Adolfo Vásquez Rocca

| E-mail: adolfovrocca@gmail.com

Marshall McLuhan’s claim that “the medium is the message” is a more-or-less foundational tenet of media studies, and it is exactly this claim that Rancière contests. In an insight that is both groundbreaking and re-hashing some 18th-century observations on aesthetics, Rancière claims that “it’s not the medium, but the operation.”

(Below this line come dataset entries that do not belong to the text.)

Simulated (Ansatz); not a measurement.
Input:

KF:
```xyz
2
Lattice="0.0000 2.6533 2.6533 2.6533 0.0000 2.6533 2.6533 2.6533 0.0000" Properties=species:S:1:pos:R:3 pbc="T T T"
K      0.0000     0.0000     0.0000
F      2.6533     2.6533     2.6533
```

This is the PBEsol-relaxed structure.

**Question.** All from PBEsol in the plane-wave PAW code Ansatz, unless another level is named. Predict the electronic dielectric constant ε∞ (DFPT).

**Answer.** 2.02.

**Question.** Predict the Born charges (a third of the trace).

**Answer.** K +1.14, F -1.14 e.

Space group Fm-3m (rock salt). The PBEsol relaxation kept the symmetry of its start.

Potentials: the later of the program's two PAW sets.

According to Rancière, the problem with media theory is that it tries to deduce a work’s aesthetic affects and political effects from the formal/empirical properties of its medium. “Contemporary mediological discourse” assumes that “the properties of apparatuses of production and diffusion” (Rancière, 18) determine every aspect of media objects and media discourse.* So, for example, some theorists argue that the aesthetics or politics of “new media” are derived from formal/structural features of specific programs, hardware configurations, or even the fact of digitization itself.** Rancière, however, thinks this tactic conflates of the “technical properties” of a medium with “the aesthetic properties” of a work’s form and content (Rancière, 2) – in other words, he’s arguing that the medium is not only not the message, it’s not what makes something art (as opposed to journalism or advertising or whatever). As famous hackers like Grandmaster Flash and T-Pain well know, the technical properties and constraints of a specific device are limited only by the creativity of their end-users. Turntables are not just for reproducing sound, just as Autotune is not just for pitch “correction,” so it would be foolish to try to find some sort of necessary, causal relationship between hip hop’s aesthetic and its means of (re)production.

What does make something art is its “operation.” An “operation” is not form, not content, but a regime of images, a set of norms and conventions that determine what counts as art and what doesn’t count as art. Rancière defines operations as the “alteration[s] of resemblance” that “produc[e] what we call art” (6); they are the markers that distinguish an art object from a mundane, utilitarian object. Think about Duchamp’s Fountain. It has no material-technical property that distinguishes it, “Fountain,” from any old urinal in any old restroom. It is, however, displayed in an artworld context, it is considered to be the singular work of an author-artist, it is considered to have both exhibit aesthetic properties and to have some sort of substantive content (broadly construed). These features are all “operations” in Rancière’s sense.*** An operation is more or less what Foucault would call a “regime of truth” or what Thomas Kuhn would call a “paradigm” – it’s an epistemological framework that doles out what counts as artistic meaning and affect, how meaning and affect are perceived, and how meaning and affect are communicated. For those familiar with Rancière’s political philosophy, “operation” is another term for “distribution of sensibility”: they are “the link between perceptions, actions, and affects” (Rancière, 5). Operations do not follow from technical-material properties of a medium, but from convention and its vicissitudes. Rancière argues that operations “create and frustrate expectations” (5) – they are norms that, when followed, produce certain kinds of pleasure (like familiarity), or, when frustrated, produce others (awe, interest in innovation). Operations are conventions, the product of history and society; “operations do not derive from the properties of [any] medium” (Rancière, 5).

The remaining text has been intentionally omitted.